Capital One's March Card Charge-Off Rate Rises to 9.33%

NEW YORK — A sharp increase in credit-card loan losses at Capital One Financial Corp. does not bode well for Bank of America Corp. and other big consumer lenders.

Capital One said Wednesday its net charge-off rate for United States card holders — the rate of loans for which collection is unlikely — rose 1.27 percentage points in one month, to 9.33% in March, exceeding the unemployment rate by an expanding margin.

Usually, card loss rates during economic stress more or less track the unemployment rate, but bankers at JPMorgan Chase & Co. and Bank of America had warned recently that the loss rates could exceed the unemployment rate in this severe downturn. The unemployment rate for March is 8.5%, up from 8.1% in February.
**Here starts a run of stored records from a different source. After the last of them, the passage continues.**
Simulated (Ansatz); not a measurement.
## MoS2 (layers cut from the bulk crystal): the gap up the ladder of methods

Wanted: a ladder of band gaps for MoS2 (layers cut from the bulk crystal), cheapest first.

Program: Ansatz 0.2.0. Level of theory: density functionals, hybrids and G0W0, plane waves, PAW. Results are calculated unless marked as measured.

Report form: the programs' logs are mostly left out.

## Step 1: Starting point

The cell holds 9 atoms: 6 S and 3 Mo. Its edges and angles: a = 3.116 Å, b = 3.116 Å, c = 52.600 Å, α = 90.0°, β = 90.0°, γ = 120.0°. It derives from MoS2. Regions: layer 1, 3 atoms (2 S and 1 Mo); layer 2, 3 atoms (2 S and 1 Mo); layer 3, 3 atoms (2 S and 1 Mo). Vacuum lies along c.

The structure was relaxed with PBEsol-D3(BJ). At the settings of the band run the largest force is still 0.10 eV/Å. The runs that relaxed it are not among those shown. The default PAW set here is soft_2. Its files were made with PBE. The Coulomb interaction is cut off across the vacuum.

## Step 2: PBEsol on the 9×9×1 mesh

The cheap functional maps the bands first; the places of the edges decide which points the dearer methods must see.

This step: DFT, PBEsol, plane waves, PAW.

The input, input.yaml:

At Capital One, "March managed-basis results show credit deterioration continued at a slightly higher-than-expected rate," Fox-Pitt Kelton analyst Bill Carcache wrote in a research report.

However, Capital One said some of the spike is because February has fewer days. Adjusted, the U.S. card charge-off rate would have been 9.00% in March, and 8.38% in February.

Capital One also disclosed that it continued to shrink its credit-card portfolio in at home and overseas.

Its net charge-offs in the auto-finance segment fell to 4.08% from 4.44%, according to a filing with the Securities and Exchange Commission. Net charge-offs for card customers oversees rose to 8.67% from 7.2% in February.

Shares of the McLean, Va., bank fell almost 7% in premarket trading, to $15.90, in a mixed market for bank stocks.